Interviewer: You and Prince wrote "Love Song" together, which is a wonderful
song. Did you and he work together or did he give you a track?
Madonna: No, he didn't give me a track. We sat down and just started fooling around. We had a lot of fun. What happened is that he played the drums and I played the synthesizer and we came up with the original melody line; I just, off the top of my head, started singing lyrics into the microphone. And then he overdubbed some guitar stuff and made a loop of it and sent it to me, and then I just started adding sections to it and singing parts to it. And then I sent it back to him, and he'd sing a part to it and add another instrument and send it back to me...it was like this sentence that turned into a paragraph that turned into a little miniseries. So it was great. It was a completely different way to work. And because of our schedules and everything, and he was in Minnesota and he likes to work there and I like to work here. So we kind of sent it back and forth. He's great. He's a real interesting...unique talent.
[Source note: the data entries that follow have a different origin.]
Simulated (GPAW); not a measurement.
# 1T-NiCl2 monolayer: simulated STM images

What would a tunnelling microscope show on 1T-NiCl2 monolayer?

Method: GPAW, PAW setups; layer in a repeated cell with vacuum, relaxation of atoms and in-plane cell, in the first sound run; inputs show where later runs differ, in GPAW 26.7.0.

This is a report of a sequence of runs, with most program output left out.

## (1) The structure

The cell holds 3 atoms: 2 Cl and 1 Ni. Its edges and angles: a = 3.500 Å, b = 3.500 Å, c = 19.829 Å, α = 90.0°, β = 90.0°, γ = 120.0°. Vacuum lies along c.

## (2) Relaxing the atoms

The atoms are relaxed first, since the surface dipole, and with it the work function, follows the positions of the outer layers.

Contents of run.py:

Interviewer: And it was an easy connection from the beginning for the two of
you?
Madonna: Yeah, it was. We started out being real admirers of each other's work. And, you know, we're already successful so we didn't have to prove anything to each other. We were on the same level. And I don't think he's had that same opportunity with other people that he's worked with. Because generally he tends to dominate everything.
Interviewer: "Act of Contrition," the closing track of Like a Prayer, has
backwards masking and other mysterious elements. Did he have anything to do
with that one as well? The credits only say, "Produced by the powers that be."
Madonna: Yeah, he did. He played guitar on it. He also played guitar on "Keep it Together."
Interviewer: I noticed on "Act of Contrition" that you have the choir from
"Like a Prayer" reversed on that.
Madonna: Yeah, we turned the tape and played everything backwards.